This week our refrigerator broke. Well, it was 9 days ago to be exact. It was a strange thing to wake up and find the ice cube trays full of water. Hmmm. Something was not right.
The contractor declared it totaled. The warranty company wanted to fix it. I think we'll have that fridge back in a week or two. In the meantime, we're discovering the culinary possibilities of nonperishable food items and living out of a Coleman cooler stashed in our garage.
Exhibit A: camping at home.
Our other "nourishment" option is shameful: fast food. Fast not only to order, but surprisingly speedy in clinging to fat storage on various body parts. All this to the chagrin of the jeans I've just squeezed into since baby. Grrrr... Any progress I was making dialing scale numbers down ceased the day that old Kenmore breathed its last. Okay, it might have been before, but it's nice to have a scapegoat. Needless to say, my food pyramid turned upside down the past few days. The result: a growing heap of clothing that doesn't fit so well.

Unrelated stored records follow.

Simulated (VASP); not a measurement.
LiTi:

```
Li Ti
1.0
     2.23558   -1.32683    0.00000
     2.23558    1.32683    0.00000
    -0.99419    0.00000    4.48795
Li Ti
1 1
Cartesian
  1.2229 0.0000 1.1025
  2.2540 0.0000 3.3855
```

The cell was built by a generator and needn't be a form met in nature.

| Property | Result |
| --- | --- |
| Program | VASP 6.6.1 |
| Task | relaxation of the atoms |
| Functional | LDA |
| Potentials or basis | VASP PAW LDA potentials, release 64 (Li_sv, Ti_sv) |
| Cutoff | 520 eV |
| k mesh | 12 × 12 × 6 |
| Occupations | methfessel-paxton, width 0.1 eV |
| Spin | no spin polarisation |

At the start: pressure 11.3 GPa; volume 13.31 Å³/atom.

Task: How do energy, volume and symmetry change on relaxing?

As it turns out my 15 year old metabolism must have stayed back at my parents' house when I moved out - cause I think that's the last time I've seen it. Well, I am going to do something about this, besides whine via blog. I could be complacent, I suppose, but it's not really in the budget to replace half of my wardrobe. Action must be taken. So last Saturday I started a six-week program through work called "Get Fit". We get points in the form of "miles" for every 15 minutes of exercise we do, plus adding fruits and veggies to our diets. For a girl who's proud she made it half the day without digging into the Thin Mints, I'm going to need more points options. I'm also going to need two more hours inserted into the day, preferably after work. Not sure who I need to talk to about that. And since the only exercise I can tolerate is running, I'm going to need the weather to give me a break, for lack of a gym membership. Or I guess I could run in place in front of a mirror in my bedroom. Oh boy! This is going to be a long six weeks.
All this to say I welcome the accountability of cyberspace. I'm not trying to lose 50 pounds or anything, and I'm not going to post my weekly weight loss so don't get any ideas. But feel free to ask about my progress. And now, since it's way past my bed time, I'm going to sleep, which I hear is a great weight loss tool, if only my baby would recognize that.